Berlin-based Templin grew up in Germany and Argentina. “As a little girl I stood in the middle of a group of children and couldn’t understand why girls weren’t allowed to take part in a test of courage,” she writes in a director’s statement of her own. “So, I went to the hairdresser with my mum, had my hair cut, came back, and was allowed to participate. Already as a child I had, like many children, the natural impulse to want to decide freely what I may or may not do. What I say or not. Who I am or who I am not. I have always found the social distribution of roles between men and women questionable.”

Templin first learned about the Burrneshas through a photographic exhibition.

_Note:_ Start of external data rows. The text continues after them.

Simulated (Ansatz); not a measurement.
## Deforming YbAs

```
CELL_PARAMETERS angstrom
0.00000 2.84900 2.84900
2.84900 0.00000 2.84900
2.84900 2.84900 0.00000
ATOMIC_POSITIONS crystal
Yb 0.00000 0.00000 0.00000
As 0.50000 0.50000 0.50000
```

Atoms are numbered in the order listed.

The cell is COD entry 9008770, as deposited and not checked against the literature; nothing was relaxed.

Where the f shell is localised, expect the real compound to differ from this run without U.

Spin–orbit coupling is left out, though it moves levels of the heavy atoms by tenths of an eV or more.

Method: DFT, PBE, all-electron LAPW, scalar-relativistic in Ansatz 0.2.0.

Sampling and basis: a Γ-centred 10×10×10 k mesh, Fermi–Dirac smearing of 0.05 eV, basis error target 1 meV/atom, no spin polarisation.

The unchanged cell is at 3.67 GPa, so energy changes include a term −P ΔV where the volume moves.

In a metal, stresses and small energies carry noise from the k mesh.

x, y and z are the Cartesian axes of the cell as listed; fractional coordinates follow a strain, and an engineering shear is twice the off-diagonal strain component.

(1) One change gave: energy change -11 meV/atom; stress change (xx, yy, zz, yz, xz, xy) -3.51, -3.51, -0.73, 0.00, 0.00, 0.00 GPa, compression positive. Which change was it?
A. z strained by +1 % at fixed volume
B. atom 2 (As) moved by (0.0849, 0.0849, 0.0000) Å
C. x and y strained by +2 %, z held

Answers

“The Burrneshas,” she writes, “have chosen the path of self-determined life with all its consequences. None of them regretted their decision. Isn’t that what we should all do? To remain true to oneself and to live according to it. Regardless of gender and conventions, regardless of society-made restrictions and boxes. Perhaps therein lies the secret of meaning and happiness. The experience with the Burrneshas has expanded my mind. I hope that the spark will also spread to the audience.”

Stranger Film Sales, based in France, is handling international sales of House with a Voice. Among the other films represented by Stranger Film Sales are We Will Not Fade Away by Alisa Kovalenko and A Picture to Remember by Olga Cerhnyk.

In addition to Friday’s world premiere, House with a Voice will screen on Sunday, March 10. The documentary is a production of Filmkantine UG, directed by Kristine Nrecaj and Birthe Templin, and produced by Katrin Springer. Ruoyao Jane Yao is the production consultant. Alfred Nrecaj is the cinematographer; Evelyn Rack edited the film.